Speech recognition has long been the holy grail of computer data input. Or rather, we most wanted to control our computers via voice – watch episodes of Star Trek from the 1960s. The problem has always been that what we want to do with our computers does not necessarily give us voice interaction. That is not to say that it cannot be done. Mac has long had voice control, and the current incarnation macOS 10.15 Catalina is pretty good for those who trust it. The simple fact is, however, that modern computer interfaces are designed to be navigated and manipulated with a pointing device and a keyboard.
More interesting is dictation, where you create text by talking to your device instead of typing on a keyboard. (And yes, I dictated the first draft of this article.) Dictation is a skill, but it is one that many lawyers and executives used to be able to pick up. More recently, we have become accustomed to dictating short text messages using the dictation features of iOS.

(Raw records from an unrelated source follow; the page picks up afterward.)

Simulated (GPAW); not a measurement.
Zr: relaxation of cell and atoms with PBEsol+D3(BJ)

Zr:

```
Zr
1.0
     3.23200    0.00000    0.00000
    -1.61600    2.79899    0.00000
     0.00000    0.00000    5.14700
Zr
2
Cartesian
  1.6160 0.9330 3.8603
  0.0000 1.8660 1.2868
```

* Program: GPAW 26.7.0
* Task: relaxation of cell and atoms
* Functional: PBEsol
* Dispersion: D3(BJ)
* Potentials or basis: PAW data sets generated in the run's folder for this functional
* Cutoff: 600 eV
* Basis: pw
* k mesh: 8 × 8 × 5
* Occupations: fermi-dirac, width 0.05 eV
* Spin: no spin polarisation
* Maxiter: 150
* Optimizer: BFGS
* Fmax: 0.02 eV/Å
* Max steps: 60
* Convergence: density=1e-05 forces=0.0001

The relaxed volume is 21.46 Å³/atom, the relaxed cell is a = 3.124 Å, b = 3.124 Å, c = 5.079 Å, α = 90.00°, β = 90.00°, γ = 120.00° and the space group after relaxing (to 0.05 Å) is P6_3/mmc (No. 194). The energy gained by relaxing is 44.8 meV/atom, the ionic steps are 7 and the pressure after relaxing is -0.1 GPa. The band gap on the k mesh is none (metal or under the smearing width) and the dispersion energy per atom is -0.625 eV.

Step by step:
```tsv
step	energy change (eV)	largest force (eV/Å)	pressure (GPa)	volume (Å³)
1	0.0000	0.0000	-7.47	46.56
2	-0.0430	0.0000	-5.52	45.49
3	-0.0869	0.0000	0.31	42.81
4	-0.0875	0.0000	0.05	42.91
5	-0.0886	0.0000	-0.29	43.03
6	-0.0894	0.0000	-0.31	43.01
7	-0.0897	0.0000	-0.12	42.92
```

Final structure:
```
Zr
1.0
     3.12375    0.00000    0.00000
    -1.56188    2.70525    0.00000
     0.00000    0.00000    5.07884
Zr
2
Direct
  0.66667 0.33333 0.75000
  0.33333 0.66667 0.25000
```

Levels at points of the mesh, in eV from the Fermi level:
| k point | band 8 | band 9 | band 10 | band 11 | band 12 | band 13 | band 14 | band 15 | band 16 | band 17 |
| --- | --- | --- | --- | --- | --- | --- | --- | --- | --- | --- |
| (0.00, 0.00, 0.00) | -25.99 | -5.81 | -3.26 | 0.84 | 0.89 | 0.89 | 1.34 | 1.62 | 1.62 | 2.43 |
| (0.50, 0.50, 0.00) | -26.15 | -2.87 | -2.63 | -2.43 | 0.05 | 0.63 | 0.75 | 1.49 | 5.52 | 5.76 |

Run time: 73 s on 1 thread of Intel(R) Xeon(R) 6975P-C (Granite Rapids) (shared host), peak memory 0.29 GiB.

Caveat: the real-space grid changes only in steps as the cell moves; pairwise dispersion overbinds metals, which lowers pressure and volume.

Dictation in iOS is far from perfect, but when the option is to type on a small virtual keyboard, even imperfect voice input is welcome. Most frustrating is that you can not fix errors with your voice while dictating, so you either have to tolerate errors in the text or use clumsy iOS editing techniques. Once you have edited your text, you may as well have typed it from scratch.
macOS has also had dictation features for years, but it has been even less successful and less commonly used than the iOS feature, in part because it requires so much more setup than just pressing a button on a virtual keyboard.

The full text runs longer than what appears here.